Insights from Quadrant

Indigeneity on tap

A press release from the Australian Water Association:

Melbourne’s water businesses have come together to encourage Indigenous Australians to participate in the water industry.

Melbourne Water, South East Water, City West Water and Yarra Valley Water have collectively recruited Terori Hareko-Samios as Senior Project Manager – First Nation Values of Water.

Hareko-Samios will help the water businesses increase their understanding of Indigenous Australians’ connection to Country.

To achieve that goal, since starting in June, Hareko-Samios has led two workshops focusing on cultural knowledge exchange training and First Nation peoples’ connection to land and water.

“I’m enjoying this new role, there’s a commitment and a lot of goodwill to build strong relationships with the First Nation community [and] Traditional Owners and to build First Nation Water Values knowledge,” Hareko-Samios said.

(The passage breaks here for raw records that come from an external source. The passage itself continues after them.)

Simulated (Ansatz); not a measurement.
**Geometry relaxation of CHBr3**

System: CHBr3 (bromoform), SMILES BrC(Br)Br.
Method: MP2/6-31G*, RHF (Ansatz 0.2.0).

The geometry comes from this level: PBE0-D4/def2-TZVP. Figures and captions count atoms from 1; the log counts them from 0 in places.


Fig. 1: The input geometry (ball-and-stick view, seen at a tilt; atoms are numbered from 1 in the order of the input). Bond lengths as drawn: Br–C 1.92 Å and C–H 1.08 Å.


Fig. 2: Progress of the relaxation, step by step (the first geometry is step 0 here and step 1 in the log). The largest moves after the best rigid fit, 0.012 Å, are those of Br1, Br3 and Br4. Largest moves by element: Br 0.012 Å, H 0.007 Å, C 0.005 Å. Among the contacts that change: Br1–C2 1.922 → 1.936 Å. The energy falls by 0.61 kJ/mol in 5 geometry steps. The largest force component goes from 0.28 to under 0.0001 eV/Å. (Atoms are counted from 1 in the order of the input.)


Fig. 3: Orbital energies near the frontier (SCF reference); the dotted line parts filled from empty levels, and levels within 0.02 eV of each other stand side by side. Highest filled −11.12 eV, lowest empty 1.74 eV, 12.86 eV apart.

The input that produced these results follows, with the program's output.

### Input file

The initiative comes after the Victorian Government announced the first recipients of its Aboriginal Water Grants Program in July.

This aims to improve water outcomes for Aboriginal Victorians by increasing the input of traditional knowledge from Indigenous owners.

City West Water Managing Director David Ryan said it is important to understand how traditional knowledge can be used to enhance water management and ensure Indigenous Australians are represented in the water sector.

“Over generations, First Nation peoples have managed land and water sustainably, and this role will allow us to tap into their centuries of knowledge and experience,” Ryan said.

“It’s vital that as an industry, we recognise the cultural, spiritual and economic connections First Nation peoples have to land, water and resources in their relationship to Country.”

Comments

6 thoughts on “Indigeneity on tap

  • Geoffrey Luck says:

    This is part of the fiction that aborigines were “custodians” of the country. The fact is their numbers were so small they made little impact, changed nothing and used fire to suit their own purposes for hunting. They had neither the knowledge nor the technology to manage land, and especially water sustainably, so this initiative is simply part of the fantasy world pandering to the myth of an aboriginal “civilisation”.

  • Alice Thermopolis says:

    All about conjuring up pseudo-knowledge to justify the real purpose here – securing water-rights as an extension of land-rights.

    See “Indigenous Australians’ connection to Country” link.

    “It’s hard to validate traditional knowledge; in a science journal, how can I reference my great-great-great-great-great grandfather who showed his descendants and so on about how to protect and care for our waterholes?” Moggridge said.

    [How, indeed?]

    “It’s about seizing opportunities for Indigenous people to show they do have a right to water, and they have knowledge about its management that can add to and improve Western styles of water management.”

    “To give you an idea of what this looks like, Indigenous people own about 20% of the country’s land, much of it in remote and regional areas. However, their water entitlements add up to less than 0.01% of Australian water resources.

    Fuelling this disparity is the fact that although many Indigenous Australian’s have intimate knowledge of this country’s land and water, much of that is hard to quantify.

    A 2008 Australian Human Rights Commission report found that Indigenous water rights are not adequately recognised by laws and policy because Indigenous and non-Indigenous perspectives on water management greatly differ.

    “It’s about seizing opportunities for Indigenous people to show they do have a right to water, and they have knowledge about its management that can add to and improve Western styles of water management.”

  • pgang says:

    Orwell didn’t even come close to comprehending the folly of the humanist mindset,

  • Blair says:

    “This aims to improve water outcomes for Aboriginal Victorians …”
    What’s a water outcome?

  • padraic says:

    Another step in the loss of democratic control of our nation state to a minority group in what should be a unified society.

  • Lawrie Ayres says:

    Another case of aborigines invented the internet and were the first to use nuclear power. On a good day the entire pre settlement aboriginal population would use about 5 Ml of water for drinking . No washing as they had nothing to wash and little for cooking since they had nothing to cook in. Melboune probably uses 5Ml or more every hour. I am sure we have much to learn if we return to tank water and weekly baths.